Data VisualisationInteractive

5 Minutes: Turning Surroundings into Data

Turning a five-minute walk into a layered data visualisation portrait of urban experience.

Timeframe
2018
Role
Sole Designer
Context
New Design University

Problem

Cities are experienced as overlapping layers - noise, greenery, architecture - but nearly always documented in isolation, one dataset at a time.

Solution

A systematic method for capturing a five-minute walking radius across three data layers, combined into a composite map and an interactive p5.js version.

Outcome

Four interconnected maps showing that urban character only becomes visible when layers are read together. Featured as part of the university's end-of-year showcase.

Context

For this university project, I explored how a five-minute walking radius could be documented and visualised as data. Rather than treating the city as a neutral map, I wanted to capture how it is actually experienced: through noise, greenery, facades, color, and atmosphere.

I translated those observations into a set of connected visualisations, including individual data layers, a final composite map, and an interactive version built with p5.js. The project focused on turning qualitative perception into a systematic visual language.

Problem

Cities are experienced as overlapping layers, but they are usually represented in isolation. Traffic, greenery, and architecture are often documented separately, even though they are felt together. The challenge was to find a way of collecting, structuring, and visualising everyday urban surroundings so that both factual information and subjective atmosphere could be communicated at once.

How can a five-minute walk be translated into layered data in a way that makes urban experience visible, comparable, and legible?

Process

I structured the project around three themes that each captured a different aspect of the walking radius.

Building area

I examined the color distribution of facades within the five-minute radius, looking at the percentage share of different colors across buildings. I was particularly interested in relationships between old and new buildings, residential and commercial areas, and the average color character of different parts of the district.
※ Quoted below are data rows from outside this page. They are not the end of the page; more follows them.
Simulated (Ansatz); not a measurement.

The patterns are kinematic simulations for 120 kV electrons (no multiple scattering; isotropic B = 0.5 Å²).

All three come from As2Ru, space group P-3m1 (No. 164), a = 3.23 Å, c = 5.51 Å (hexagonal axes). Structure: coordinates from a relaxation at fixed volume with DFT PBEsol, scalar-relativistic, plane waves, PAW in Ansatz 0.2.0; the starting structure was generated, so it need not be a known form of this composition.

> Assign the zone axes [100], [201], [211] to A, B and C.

To collect the material, I used my iPhone camera with geotagging enabled, then extracted color values from the photographs with a digital pipette.

Traffic area

This layer focused on loudness and its relationship to traffic conditions. I measured sound levels at fixed points using the dB Meter app, which allowed me to export the data as CSV and compare average noise levels across the area.

I also tested a more experimental method by measuring noise continuously at intersections, allowing me to visualize sound as a spatial condition rather than a single reading. This helped me examine questions such as whether streets with tram tracks were generally louder, and whether the area became quieter farther away from one of the main roads. I also built an interactive version of the map in p5.js, which made it possible to explore the layers dynamically and connect the data to a more immediate experience of place.

Green space

The third layer focused on accessible outdoor space, especially the contrast between “real” green spaces and Vienna’s more temporary or urban forms of outdoor use, such as Schanigärten (tables and chairs set up on the sidewalk in front of eating and drinking places.).

Again, I used my camera to document and locate these spaces, then related them back to their surroundings to understand how greenery shaped the feel of the neighborhood.

Solution

The final outcome consisted of four interconnected maps:

  • one for green space
  • one for traffic
  • one for building character
  • one final combined map that overlaid the layers

Each individual map could be read on its own, but their real value emerged in combination. The final composite showed that no single layer could fully describe the city. Urban character only became visible when greenery, traffic, and buildings were read together.

In addition, I designed a printed brochure as a physical takeaway featuring fold-out maps.

Learnings

1. Qualitative perception can be systematised.

Subjective experience doesn't need to remain vague. With the right structure, it can be documented, compared, and visualised.

2. A city is not just one dataset.

Traffic, facades, and greenery each reveal something, but none of them is enough on its own. Meaning appears through their relationship.

3. Information design can make atmosphere visible.

The project was strongest when it moved beyond pure measurement and showed how data can describe the character of a place, not just its components.